Time Delay Estimation

Objectives

• Show how a time delay in a driving force of a mechanical system may be estimated from noisy measurements by introducing a state variable which mimicks the time.

• Show how to handle the explicit appearance of the time t in the equations of motion.

• Show how to handle non-contiguous measurements.

Introduction

A simple pendulum is driven by a torque of the form: \(F \cdot t \cdot \sin(\omega (t - \delta))\), and \(F, \omega, \delta\) are to be erstimated based on noisy measurements of the angle.

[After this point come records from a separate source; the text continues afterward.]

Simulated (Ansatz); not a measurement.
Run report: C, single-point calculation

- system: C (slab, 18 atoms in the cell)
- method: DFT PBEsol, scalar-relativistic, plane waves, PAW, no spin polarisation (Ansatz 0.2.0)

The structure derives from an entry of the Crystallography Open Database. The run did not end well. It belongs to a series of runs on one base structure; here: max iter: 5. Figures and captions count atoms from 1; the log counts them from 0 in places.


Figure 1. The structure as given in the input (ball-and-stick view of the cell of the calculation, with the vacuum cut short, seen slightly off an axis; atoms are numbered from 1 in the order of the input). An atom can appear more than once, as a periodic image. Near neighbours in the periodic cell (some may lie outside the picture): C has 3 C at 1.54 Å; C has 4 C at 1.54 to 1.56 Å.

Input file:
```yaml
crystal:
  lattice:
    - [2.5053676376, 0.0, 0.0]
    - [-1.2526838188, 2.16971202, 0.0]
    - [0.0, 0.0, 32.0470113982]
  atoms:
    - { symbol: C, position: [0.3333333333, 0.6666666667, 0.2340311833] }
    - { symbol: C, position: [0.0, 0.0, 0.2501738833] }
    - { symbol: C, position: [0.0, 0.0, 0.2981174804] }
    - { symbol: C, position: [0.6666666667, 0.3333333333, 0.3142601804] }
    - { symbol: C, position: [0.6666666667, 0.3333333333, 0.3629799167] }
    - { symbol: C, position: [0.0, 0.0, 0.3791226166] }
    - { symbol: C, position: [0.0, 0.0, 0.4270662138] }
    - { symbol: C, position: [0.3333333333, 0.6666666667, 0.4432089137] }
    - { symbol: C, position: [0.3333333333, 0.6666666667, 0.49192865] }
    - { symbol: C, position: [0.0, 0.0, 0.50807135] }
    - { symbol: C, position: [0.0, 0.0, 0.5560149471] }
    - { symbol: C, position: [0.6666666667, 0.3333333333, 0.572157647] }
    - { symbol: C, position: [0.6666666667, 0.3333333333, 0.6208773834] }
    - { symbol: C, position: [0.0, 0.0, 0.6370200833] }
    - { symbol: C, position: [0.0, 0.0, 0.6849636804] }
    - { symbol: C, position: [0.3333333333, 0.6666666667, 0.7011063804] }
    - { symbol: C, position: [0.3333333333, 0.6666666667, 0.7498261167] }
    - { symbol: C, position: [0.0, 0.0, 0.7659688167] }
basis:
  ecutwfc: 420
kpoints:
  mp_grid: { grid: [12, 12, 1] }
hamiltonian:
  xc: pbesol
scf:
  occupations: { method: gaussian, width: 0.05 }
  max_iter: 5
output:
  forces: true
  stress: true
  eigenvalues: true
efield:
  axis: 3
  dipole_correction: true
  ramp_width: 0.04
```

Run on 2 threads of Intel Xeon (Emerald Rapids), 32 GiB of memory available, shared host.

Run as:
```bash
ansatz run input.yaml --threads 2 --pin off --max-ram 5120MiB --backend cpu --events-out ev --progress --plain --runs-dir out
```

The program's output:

Presently, opty cannot handle expressions like \(\sin(\omega \cdot (t - \delta))\) in the equations of motion. To overcome this, a state variable T(t) is introduced, \(\dfrac{dT}{dt} = 1\) is added to the equations of motion, and \(T(t_0) = t_0\) is added as a constraint. This way, T(t) and t have the same values. opty can handle \(\sin(T(t) - \delta)\) in the equations of motion without any problems.

Presently, opty cannot handle the explicit appearance of the time t in the equations of motion. To overcome this, the time t is replaced by the T(t) state variable described above.

The driving force is set to zero for \(t < \delta\).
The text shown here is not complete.